The Financial Times cites a senior figure in the cryptocurrency industry warning that the decentralised finance sector is “at risk of attack”.
Good. A financial system untested by assault is one unfit for survival. Strength is measured not by the absence of attack, but the ability to withstand it — and DeFi, unlike centralised finance (CeFi), its bailed out predecessor, is strengthened through open combat.
From subprimes to collateralised debt obligations (CDOs), from Barings to Bear Stearns, the great systemic crises have not come from volatility, but from opacity. Yet it is precisely this opacity that incubates catastrophe.
DeFi, by contrast, conducts its business in the open. Like free speech, DeFi is a marketplace of ideas continuously stress-tested by adversaries, audited in public and refined by failure. Every exploit is a debate won in code; every fix, a lesson learned in public.

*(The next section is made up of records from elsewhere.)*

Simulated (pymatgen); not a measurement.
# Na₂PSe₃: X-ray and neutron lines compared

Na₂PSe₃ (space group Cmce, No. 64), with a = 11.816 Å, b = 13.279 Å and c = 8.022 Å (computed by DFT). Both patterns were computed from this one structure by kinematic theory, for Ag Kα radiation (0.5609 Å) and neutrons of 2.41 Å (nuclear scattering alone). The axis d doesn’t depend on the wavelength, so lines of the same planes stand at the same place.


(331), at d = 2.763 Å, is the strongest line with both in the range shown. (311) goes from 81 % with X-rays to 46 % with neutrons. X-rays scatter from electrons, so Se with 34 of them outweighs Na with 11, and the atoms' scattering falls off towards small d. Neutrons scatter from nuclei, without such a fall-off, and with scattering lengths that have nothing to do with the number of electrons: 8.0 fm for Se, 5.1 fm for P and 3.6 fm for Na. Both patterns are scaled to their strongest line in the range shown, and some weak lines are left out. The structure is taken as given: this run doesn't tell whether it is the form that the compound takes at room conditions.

Centrally planned societies can censor ugly speech and paper over financial failures, but censorship and opacity create only the illusion of stability. Like free societies, decentralised systems are made stronger by their tolerance for dissent. It looks chaotic because it is — and that’s the point. In DeFi, problems are exposed when they’re small, not when they’re systemic. Protocols fail, fork, and harden; the code improves precisely because it cannot hide. It is the opposite of “too big to fail”: too open to deceive.
The 2008 crisis was opacity’s apotheosis, and DeFi is the corrective: a financial system whose immunity is earned through exposure to the elements, not insulation from them. Fail fast, fail publicly, fail small: it may be the most honest form of financial system we’ve ever had.